Whatever may be said about the soundness of the above speculation, it is certain that in the great councils of Kuges and Daimios and in the discussions of the Samurai, which the advent of the foreigners called into being, lay the germ of the future constitutional parliament of Japan.

[Footnote 1: Genje Yume Monogatari. Translated by Mr. Ernest Satow, and published in the columns of the Japan Mail.]

[Footnote 2: The original gives names of some prominent officials thus summoned.]

[Footnote 3: This is also quoted in F.O. Adams's History of Japan, Vol. I., p. 109. I have compared the passage with the original and quote here with some modifications in the translation.]

[Footnote 4: Jo-i means to expel the barbarians; Kai-Koku means to open the country.]

[Footnote 5: Given also in Kai-Koku Simatsu, p. 166; Ansei-Kiji, pp. 219, 220.]

[Footnote 6: Life of Ii Nawosuke Tokyo, 1888.]

[Footnote 7: Dickson's Japan, p. 454.]

[Footnote 8: American Executive Document, Diplomatic Correspondence, Part 3, 1865-66, p. 233, 1st Sess. 39th Cong.]

[Footnote 9: American Executive Document, Diplomatic Correspondence, Part 3, 1864-65, p. 502, 2d Sess. 38th Cong.]

[Footnote 10: See Ansei-Kiji, pages 1, 3, 57, 59, 61, 174, 192, 352; Bosin-Simatsu, Vol. II., pp. 4, 69; Vol. III., pp. 379, 414; Vol. IV., pp. 121, 152.]
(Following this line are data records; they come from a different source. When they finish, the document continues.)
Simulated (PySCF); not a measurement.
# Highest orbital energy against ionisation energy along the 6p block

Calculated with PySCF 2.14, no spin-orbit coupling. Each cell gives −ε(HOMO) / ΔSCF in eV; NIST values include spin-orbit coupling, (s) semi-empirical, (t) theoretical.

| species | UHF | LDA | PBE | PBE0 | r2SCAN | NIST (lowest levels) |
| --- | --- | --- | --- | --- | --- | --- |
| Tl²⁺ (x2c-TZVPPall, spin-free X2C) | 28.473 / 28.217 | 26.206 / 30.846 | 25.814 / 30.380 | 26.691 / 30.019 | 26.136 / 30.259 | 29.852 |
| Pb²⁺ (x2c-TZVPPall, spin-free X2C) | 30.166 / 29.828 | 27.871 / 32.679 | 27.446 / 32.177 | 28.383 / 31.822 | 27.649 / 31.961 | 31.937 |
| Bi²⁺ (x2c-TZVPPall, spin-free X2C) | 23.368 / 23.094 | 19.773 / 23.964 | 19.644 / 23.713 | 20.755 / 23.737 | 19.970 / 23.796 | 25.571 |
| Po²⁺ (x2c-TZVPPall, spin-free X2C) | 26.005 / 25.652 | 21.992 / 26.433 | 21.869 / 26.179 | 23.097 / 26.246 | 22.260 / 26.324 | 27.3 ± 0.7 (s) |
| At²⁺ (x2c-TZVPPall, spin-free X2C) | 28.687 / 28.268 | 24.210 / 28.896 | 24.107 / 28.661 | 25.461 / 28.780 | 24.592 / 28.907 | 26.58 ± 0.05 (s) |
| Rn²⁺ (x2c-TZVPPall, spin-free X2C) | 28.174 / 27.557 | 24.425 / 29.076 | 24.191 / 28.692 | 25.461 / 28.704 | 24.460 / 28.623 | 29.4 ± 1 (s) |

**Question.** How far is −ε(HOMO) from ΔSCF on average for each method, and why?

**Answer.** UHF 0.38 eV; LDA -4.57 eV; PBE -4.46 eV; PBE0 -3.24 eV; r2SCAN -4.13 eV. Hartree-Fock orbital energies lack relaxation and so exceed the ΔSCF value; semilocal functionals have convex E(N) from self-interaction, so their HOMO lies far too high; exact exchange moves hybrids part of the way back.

[Footnote 11: American Executive Document, Diplomatic Correspondence, Part 3, 1864-65, p. 486, 3d Sess. 38th Cong.]

[Footnote 12: Principles of Sociology, p. 540.]



In the last chapter we have noticed what a commotion had been caused in Japan by the sudden advent of Commodore Perry, how the councils of Kuges and Daimios were called into spontaneous life by the dread of foreigners and by the sense of national weakness, and how the bombardments of Kagoshima and Shimonosheki tested these fears and taught the necessity of national union. I have remarked that free government is not necessarily the sole heritage of the Aryan race, but that the presence of foreigners, the change of the military form of society into the industrial form, the increase in importance of the individual in the community, are sure to breed a free and representative system of government.

In the following chapter we shall see the downfall of the Shogunate, the restoration of the imperial power to its pristine vigor, and the destruction of feudalism.

"The study of constitutional history is essentially a tracing of causes and consequences," says Bishop Stubbs, "not the collection of a multitude of facts and views, but the piecing of links of a perfect chain."

I shall therefore not dwell upon the details of the events which led to the downfall of the Shogunate, but immediately enter into an inquiry concerning the causes.

Three causes led to the final overthrow of the Shogunate:

I. The Revival of Learning. The last half of the eighteenth and the first half of the present century witnessed in Japan an unusual intellectual activity. The long peace and prosperity of the country under the rule of the Tokugawa dynasties had fostered in every way the growth of literature and art. The Shoguns, from policy or from taste, either to find a harmless vent for the restless spirit of the Samura or from pure love of learning, have been constant patrons of literature. The Daimios, too, as a means of spending their leisure hours when they were not out hawking or revelling with their mistresses, gave no inattentive ear to the readings and lectures of learned men. Each Daimioate took pride in the number and fame of her own learned sons. Thus throughout the country eminent scholars arose. With them a new era of literature dawned upon the land. The new literature changed its tone. Instead of the servility, faint suggestiveness, and restrained politeness characteristic of the literature from the Gen-hei period to the first half of the Tokugawa period, that of the Revival Era began to wear a bolder and freer aspect. History came to be recorded with more truthfulness and boldness than ever before.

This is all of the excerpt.